Storing elements in a sequence (Part 1)

Example: any number of pizza toppings

Being able to use an index to find a character in a string made it easy to write while loops to process each character in order.

What if we wanted to process a sequence of numbers or strings or other data? Or what if we wanted group together an unknown number of related values such as, for example, pizza toppings, so that we could use the entire group as an input or output?

Sequences

Each language has at least one way to group data values and at least one way to put data values in an order. This does not mean that they are in increasing order for numbers or alphabetical order for strings, but rather any order you choose, like the order of characters in a string.

A sequence is a group of data values, given in order.

Other terms

Depending on the language, this is an array or a list.

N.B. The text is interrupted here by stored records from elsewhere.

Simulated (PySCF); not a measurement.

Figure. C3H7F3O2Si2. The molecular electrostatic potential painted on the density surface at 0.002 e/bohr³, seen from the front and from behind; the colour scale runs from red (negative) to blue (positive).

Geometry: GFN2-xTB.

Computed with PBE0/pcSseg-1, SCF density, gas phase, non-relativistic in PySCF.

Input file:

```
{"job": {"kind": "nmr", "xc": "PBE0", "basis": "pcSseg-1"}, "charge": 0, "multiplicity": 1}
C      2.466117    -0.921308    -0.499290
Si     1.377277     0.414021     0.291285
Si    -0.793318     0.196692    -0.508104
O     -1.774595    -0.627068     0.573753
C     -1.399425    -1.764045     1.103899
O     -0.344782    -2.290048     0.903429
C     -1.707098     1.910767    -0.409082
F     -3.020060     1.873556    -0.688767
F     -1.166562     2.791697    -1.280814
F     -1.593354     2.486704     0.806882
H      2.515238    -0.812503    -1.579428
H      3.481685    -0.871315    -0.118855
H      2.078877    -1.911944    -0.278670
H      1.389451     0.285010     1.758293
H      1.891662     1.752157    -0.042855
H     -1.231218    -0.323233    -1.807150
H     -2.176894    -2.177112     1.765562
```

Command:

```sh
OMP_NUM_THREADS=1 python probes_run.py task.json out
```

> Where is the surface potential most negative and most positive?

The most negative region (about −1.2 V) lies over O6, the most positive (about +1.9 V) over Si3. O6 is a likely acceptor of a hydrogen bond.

Different languages support different types of sequences. Common names you might encounter are "array" and "list", which typically describe two different ways of grouping and ordering data. Just like in a string, the position of a value is its index and usually counting starts from zero:

An index is a position of a value. For example, as shown in the figure below, in the sequence [9, 2, 1, 4, 6, 5, 8, 3, 4, 1, 7], the index of 4 is 3.

Definition

Each value is an element or item of the sequence.

We refer to the individual values as elements or items.

String-like sequence functions

Not surprisingly, many functions that are useful for strings are also useful for sequences like extracting a single element or a subsequence. For example, considering the sequence [9, 2, 1, 4, 6, 5, 8, 3, 4, 1, 7], the same functions used to extract an element of a string can be used to extact the element 4. Also, the same function used to extract a substring can be used to extract the subsequence [4, 6, 5, 8].

Pseudocode for sequence functions and operations

We will use the same notation as we did for strings to determine the length of a sequence, finding a particular element, or concatenating two sequences:

The pseudocode length([5, 2]) gives the result 2, which is the length of the sequence [5, 2].
The pseudocode [5, 2, 7][0] gives the result 5, which is the the element with index 0 in the sequence [5, 2, 7].
The pseudocode [5, 2, 7]+[4] gives the result [5, 2, 7, 4], which is the concatenation of the sequences [5, 2, 7] and [4].

Caution

Square brackets are used for both sequences and indices.

Notice that in the second example, square brackets are being used in two different ways. The brackets around 5, 2, and 7 indicate a list, and the brackets around [0] indicate an index. In the second example, the single number 4 inside brackets indicates a list of length 1, not an index.

Caution

The assumption that sequences can be concatenated may not hold for all languages.

Although we will use concatenation in our pseudocode, this may not be supported in all languages.

Sequences in memory

The variable "pets" points to the sequence "cat", "ape", "dogs", "fox", "bat" with indices 0, 1, 2, 3, 4, respectively.

To visualize how a sequence is stored, you can imagine a variable name pointing to a group of indices and addresses, where each index points to the item stored in that location. For example, as shown in the figure below, consider the indices 0, 1, 2, 3, and 4 pointing to the items "cat", "ape", "dogs", "fox", and "bat" stored in some memory locations, respectively. As shown in the figure on the right, the variable "pets" points to the group of indices 0, 1, 2, 3, and 4.

"cats"

"ape"

"dogs"

"fox"

"bat"

Strings versus sequences

Given that sequences are more general and have a lot of the same functionality of strings, why not make a sequence of characters instead of a string?

Definition

Data is immutable if it cannot change.

Otherwise, it is mutable and can be changed using mutation.

The answer has to do with mutability. Data is either immutable, which means that it can't change, or mutable, which means that it can change. The process of change is called mutation. So far, all the data we have seen is immutable. Since strings are immutable, if you try to assign a new value to a position, an error results. For example, the pseudocode "cat"[1] ← "o" causes an error. But for a sequence, such an assignment can take place. For example, "pets"[4] ← "ant" is allowed.

Caution

Assigning a new value to an existing variable is not mutation. It changes the address associated with the name but not the data itself.

You might be wondering why numbers are immutable since we can change a variable to a different number. The key point is that mutation is not the same as assigning a new address in an address book.

Not mutation

The variable x is assigned the value 10.

So our previous visualizations of memory did not represent mutation. We first assigned the value 10 to x: x ← 10.

The variable x is assigned the value 20, after it is first assigned the value 10.

Next we assigned the value 20 to x: x ← 20. When we reassigned x to 20, we didn't change 10. Instead, we allocated new memory for 20 and then used that address in the address book entry for x. This is just like the example with the cranberries: we didn't mutate the apricots so that they turned into cranberries, we allocated new space for the cranberries and left the apricots alone.